Saturday 26 December 2015

Chasm by Nick Land: Review

Chasm is Nick Land's latest offering to the world of (e-)letters, and it's certainly a welcome addition to my Kindle library. Although, it's very, very odd (but then again, if you know the first thing about Land you knew to expect, and, indeed, welcome that).

The writing is a lot tighter than in Phyl-Undhu, his previous work of fiction, released last year. His focus is much sharper, the narrative strays less (don't get me wrong, as I've already attested to, Phyl-Undhu is brilliant), and yet it's much more difficult to say what the hell Chasm is about. P-U remained in conceptual territory I have a fairly good familiarity with (The Great Filter, Fermi, the simulation hypothesis), while everything here is much more abstract, which is entirely the point: it contains an appendix called 'Manifesto for an Abstract Literature' after all. Land's inner maths (Qabalah) nerd was obviously having a lot of fun here, and my comparative numerical illiteracy blunted my enjoyment a little.

The story follows five men in a boat ('Oh, is he doing Heart of Darkness?' I asked myself early on. Well, sort of.), sent out into the Pacific by the mysterious QASM corporation to dispose of something by dropping it into the Mariana Trench. The object in question is described as more of an absence than a presence, a block of unrelfective material which presumably contains something. This is pure MacGuffin of course, which Land more-or-less explicitly admits, but by Cthulhu it's creepy all the same. As the journey continues, the crew enter into a state of total insomnia...and yet, the lack of sleep doesn't keep them from dreaming...

This is pure Nick Land. There's much Lovecraft in the crew's decaying sanity, and the horror from the sea vibe, with delicious passages discussing the life that lives around deep-sea volcanic vents so far, far down that the sun's rays never reach down to them except in the form of the faintest of particle rays; the preoccupation with numbers; broken causality and linearity; suggestions of an alignment between corporate and 'deep state' interests. Like Phyl-Undhu, there's some interesting stuff in the appendices, which I don't think I've ever seen on Xenosystems so it may very well be unique to this publication. And again like Phyl-Undhu, this feels a lot like a puzzle that Land is expecting us to try and solve, though, for reasons that will become obvious when you read it, I'm not sure how willing I am to let this stuff too far into my head.
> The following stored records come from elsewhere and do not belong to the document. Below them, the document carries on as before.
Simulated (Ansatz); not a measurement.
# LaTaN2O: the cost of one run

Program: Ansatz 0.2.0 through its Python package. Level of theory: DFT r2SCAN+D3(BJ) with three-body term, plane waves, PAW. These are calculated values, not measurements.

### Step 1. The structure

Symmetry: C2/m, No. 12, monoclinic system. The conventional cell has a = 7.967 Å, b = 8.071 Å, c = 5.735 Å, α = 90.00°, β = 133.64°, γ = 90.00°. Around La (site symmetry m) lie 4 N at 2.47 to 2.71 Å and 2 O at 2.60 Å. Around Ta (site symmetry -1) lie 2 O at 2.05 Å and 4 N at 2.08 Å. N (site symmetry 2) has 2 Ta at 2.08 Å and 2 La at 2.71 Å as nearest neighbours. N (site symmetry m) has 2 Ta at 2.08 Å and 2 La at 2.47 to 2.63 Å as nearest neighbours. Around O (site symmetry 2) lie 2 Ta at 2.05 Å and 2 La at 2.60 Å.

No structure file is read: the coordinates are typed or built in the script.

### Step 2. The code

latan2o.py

In terms of sheer construction, Chasm is better than Phyl-Undhu, though I must confess I enjoyed the latter slightly more. It gives you a taste of the wider world of its setting, without giving you too much to chew on, leaving you wanting more, which is always a good move for speculative fiction. I think Chasm is best approached as an experiment, rather than just the cleverer kind of weird story. It's an experiment in constructing a literature composed of hints and suggestions at the abstract, perhaps even the thing-in-itself, rather than giving us anything definite.

To quote the appendix:

Abstract literature writes in clues, with clue words, but without hope. It is the detective fiction of the insoluble crime, the science fiction of an inconceivable future, the mystery fiction of the impregnable unknown, proceeding through cryptic names of evocation, and rigid designators without significance. The weirdness it explores does not pass, unless to withdraw more completely into itself. There is no answer, or even - for long- the place for an answer. Where the solution might have been found waits something else. Description is damage.

The best monster is one you never see. Everyone knows that. The only disappointing moment in Alien is when you actually see the bloody thing at the end. A perfect horror story would be one where you never see anything, or hear anything, or even really know anything. It's one where you detect hints, notice clues, but can never quite correlate all of the knowledge in your mind together sufficiently to guess at the shape of the monster. That is what Land is doing, and he does it well.

There's not much more I can say, which is due to the nature of the beast in question, so I'll leave you here.

Tuesday 22 December 2015

Phyl-Undhu by Nick Land: Review

The good Mr Land has a new e-book out, Chasm. Buy it at once. I've not read it yet, but its publication gave me the well-needed nudge to do what I kept meaning to do, and go back and read Land's last offering, Phyl-Undhu, released about this time last year. Buy it at once also.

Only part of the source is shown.